Sec. 199 Deduction

By Lesli S. Laffie, J.D., LL.M.

The Service has released a new “Industry Director Directive” on the Sec. 199 domestic production activities deduction (DPAD). The directive, along with an associated document entitled “Minimum Checks for Section 199; Law and Explanation,” details the minimum audit checks IRS examiners are expected to complete when scrutinizing a corporation’s Sec. 199 DPAD. The directive is not an official legal pronouncement and cannot be used, cited or relied on as such; however, it provides corporations and their tax advisers with valuable insights on the aspects of Sec. 199 likeliest to be probed on audit.

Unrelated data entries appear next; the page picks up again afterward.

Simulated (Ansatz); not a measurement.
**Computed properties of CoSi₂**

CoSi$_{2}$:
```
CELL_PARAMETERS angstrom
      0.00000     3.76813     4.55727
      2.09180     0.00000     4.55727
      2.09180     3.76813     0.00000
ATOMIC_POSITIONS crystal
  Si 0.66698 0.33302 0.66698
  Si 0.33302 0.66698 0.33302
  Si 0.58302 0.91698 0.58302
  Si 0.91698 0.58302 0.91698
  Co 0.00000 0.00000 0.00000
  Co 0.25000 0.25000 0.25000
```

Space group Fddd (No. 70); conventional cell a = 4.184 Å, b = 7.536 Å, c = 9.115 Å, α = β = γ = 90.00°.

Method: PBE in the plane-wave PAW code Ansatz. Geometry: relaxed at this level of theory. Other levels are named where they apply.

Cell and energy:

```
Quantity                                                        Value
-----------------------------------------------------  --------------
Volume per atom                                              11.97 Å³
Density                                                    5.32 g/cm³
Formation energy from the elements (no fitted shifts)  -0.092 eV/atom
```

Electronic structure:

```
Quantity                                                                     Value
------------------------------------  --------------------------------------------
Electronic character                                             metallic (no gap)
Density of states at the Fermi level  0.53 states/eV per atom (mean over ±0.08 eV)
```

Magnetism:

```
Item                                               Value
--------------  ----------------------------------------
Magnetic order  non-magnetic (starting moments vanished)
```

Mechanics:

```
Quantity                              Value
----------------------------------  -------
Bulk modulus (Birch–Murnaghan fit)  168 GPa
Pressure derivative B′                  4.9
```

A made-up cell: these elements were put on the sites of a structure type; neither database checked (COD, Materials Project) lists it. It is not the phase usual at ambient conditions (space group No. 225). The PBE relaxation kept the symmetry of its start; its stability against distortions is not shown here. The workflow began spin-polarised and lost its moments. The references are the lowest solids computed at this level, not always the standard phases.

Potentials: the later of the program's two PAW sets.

Minimum checks: Under the directive, there are five minimum audit checks examiners should undertake to achieve a “comfort level with the taxpayer’s compliance level,” and give “the subsequent year examination teams a base for further review of the deduction.”

  1. Does the taxpayer’s business make sense with the DPAD’s activity requirements? Examples: Most resellers (e.g., clothing stores and wholesalers) should not be claiming the deduction, nor should most professional service companies, as they are selling their services, even if in the process they provide a tangible item (such as a legal document). Auditors are instructed to review the corporation’s website and annual report, among other sources, to answer this question.

  2. Compare the domestic production gross receipts (DPGR) reported on Form 8903, Domestic Production Activities Deduction, to the gross receipts or sales less returns and allowances on Form 1120, line 1(c). Gross receipts reported on line 1(c) should be greater than the DPGR reported on line 1 of Form 8903. If the gross receipts on Form 8903 match the gross receipts on line 1(c), the taxpayer may have not allocated to non-DPGR nonqualified income amounts such as gross receipts for services or for resale items, if applicable (this assumes the Regs. Sec. 1.199-1(d)(3)(i) de minimis rule does not apply). However, there may be situations in which DPGR is greater than total gross receipts, such as when partnership or S corporation flowthrough income is not reflected on Form 1120.

  3. Is the taxpayer required to allocate gross receipts to remove nonqualified embedded service income, or determine the qualified income portion of a component of an item? If so, how did the taxpayer determine an allocation method? In some cases, the taxpayer must allocate gross receipts between qualifying and nonqualifying items. For example, if it produces/sells widgets and also buys/sells widgets, only the gross receipts from producing/selling widgets will qualify. In other cases, the taxpayer must allocate the gross receipts of an individual item between qualifying and nonqualifying portions. For example, if it produces/sells an item that includes nonqualifying services, it must make an allocation to determine the qualifying portion. However, no allocation is required when the service portion is one of the items specified in Regs. Sec. 1.199-3(i)(4), such as a qualified warranty, delivery, operating manual or installation not separately stated or separately offered by the taxpayer.

  4. If the taxpayer is required to use the Sec. 861 method to allocate and apportion deductions, has it used it, and is it consistent with the application of Sec. 861 for foreign tax credit purposes, if applicable? The Sec. 861 method must be used to allocate and apportion deductions if the taxpayer’s average annual gross receipts exceed $100 million or total assets at the end of the tax year exceed $10 million. Within Sec. 861, there are various methods taxpayers can use to make allocations (e.g., gross receipts and asset methods), but they must be consistent with the chosen methods. (For a discussion of the methods, see Rollinson, et al., “Allocation and Apportionment of Expenses for Sec. 199 Purposes,” TTA, June 2006, p. 336.)